Processed tomato supply chain of Northern Italy

Area characterisation: 

The processed tomato supply chain of northern Italy covers four Regions (Emilia-Romagna, Lombardy, Piedmont, Veneto) and an autonomous Province (Bolzano) and the case study focuses on an area belonging to 37 municipalities of the Provinces of Parma and Piacenza where historical roots and core business are mainly located.

The supply chain is organised in an Inter-branch Organisation recognised by the Region and the European Union. It accounts for 39,000 hectares of tomato plants, comprises 2,000 producers grouped in 15 Producers
Organisations and 24 processing companies operating in 29 plants, processes 3 million tons of tomatoes into concentrate, pulp and paste that represent 50% of the overall Italian processing tomato, 25% of the European production and 6.5% of world production.

Main environmental and social benefits investigated are water quality and supply and healthy functioning soils, whose provision is marketdriven (increasing demand for sustainable food products and for quality,
social and environmental certifications) and characterised by policy support with indirect focus.

Objective: 

34 case studies were planned by the H2020 PEGASUS project in different farming and forest systems and along the supply chain in 10 EU countries, to: 

  • examine the issues faced in ensuring effective provision of public goods/ecosystem services from farming & forest activities; and 
  • find solutions to enable the economic social and environmental sustainability of the EU’s farmed & forest areas.
Actions: 

The case study examines how stakeholder interactions, market and environmental pressures, and EU/national
regulations led to an alignment of interests and enabled the introduction of farming methods and technological
innovations to improve the management of water & soil resources.

Potential impacts/benefits: 

The provision of environmental and social benefits is indirectly delivered through productive and investment choices of the supply chain actors (producers and processors), which were urged to guarantee production and processing viability by dealing with severe emergencies related to soil and water (mainly nitrate pollution, drought, floods, competition for natural resources) and to gain competitive advantage by meeting new consumers’ demand (certified quality food, environmental-friendly productions).

Faced with the pressing need to tackle the challenges of environmental, economic and social sustainability, the supply chain found a collective response marked by two major turning points: the introduction and widespread application of integrated production in the early ‘90s and of drip irrigation in the early 2000s.

Environmental and social benefits provision is favoured by private initiative and a key role is played by collective action rooted in shared history, mutual trust, common values and goals. However, the supportive role of policies with indirect focus (CMO, RDP, regional funding and services) is also highly relevant.

Transferability of the result: 
  1. The territorial (or supply chain) approach chosen is a key success factor for the sustainability of the initiative as emphasis is not put on crop production alone but on the resilience of the whole supply chain.
  2. The creation of the Interbranch Organisation bringing together Producers’ Organisations and processing firms helped to overcome the problem of a lack of harmonized requirements for regional Integrated Production and for product traceability.
  3. The reputation and recognisable quality of the product underpins the relationship with consumers.
  4. Mutual trust among the parties involved facilitated the formation of collective action to develop strategies jointly to face the threats posed by global competition. 
  5. The adoption of new rules and contractual arrangements between producers and processors, enforced through private schemes, provides some guarantee about market stability, farmers’ income, and on the quality of products from the northern Italian supply chain.

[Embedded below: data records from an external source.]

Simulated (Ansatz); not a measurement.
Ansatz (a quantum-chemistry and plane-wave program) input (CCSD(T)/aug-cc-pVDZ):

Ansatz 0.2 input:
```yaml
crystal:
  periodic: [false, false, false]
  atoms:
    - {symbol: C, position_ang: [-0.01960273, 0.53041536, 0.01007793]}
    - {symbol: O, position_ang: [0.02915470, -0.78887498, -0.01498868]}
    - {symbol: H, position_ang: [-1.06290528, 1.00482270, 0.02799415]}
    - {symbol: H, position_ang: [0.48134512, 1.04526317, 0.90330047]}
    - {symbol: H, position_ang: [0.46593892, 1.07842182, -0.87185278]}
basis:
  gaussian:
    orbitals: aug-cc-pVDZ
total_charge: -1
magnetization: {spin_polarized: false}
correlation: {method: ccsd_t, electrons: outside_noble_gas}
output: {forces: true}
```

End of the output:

Further improvement in the provision of environmental and social benefits could come from a more widespread adoption of innovative techniques such as conservation agriculture, precision farming and irrigation decision support systems.

Lessons learned: 

Public policies enhanced only indirectly progress and factors enabling awareness and provision of environmental and social beneficial outcomes. Networking, rigorous respect of production protocols, agreed rules of behaviour and widespread use of innovation connected to use of soil and water resulted from economic decisions and governance arrangements of supply chain private actors. The supply chain acts as a point of convergence of all existing policies and financing (sectoral, territorial, environmental, etc.) and managed to drift them to support and implement local economic and environmental strategies over time.

Policies frame a comprehensive local plan for change of the tomato supply chain, but isolated single measures and projects do not necessarily assure robust long-term economic, social and environmental sustainability. In the near future, best practices adopted by the supply chain and changes occurred in local organisational patterns should be taken into deeper consideration and should help to rewrite policy provisions accordingly.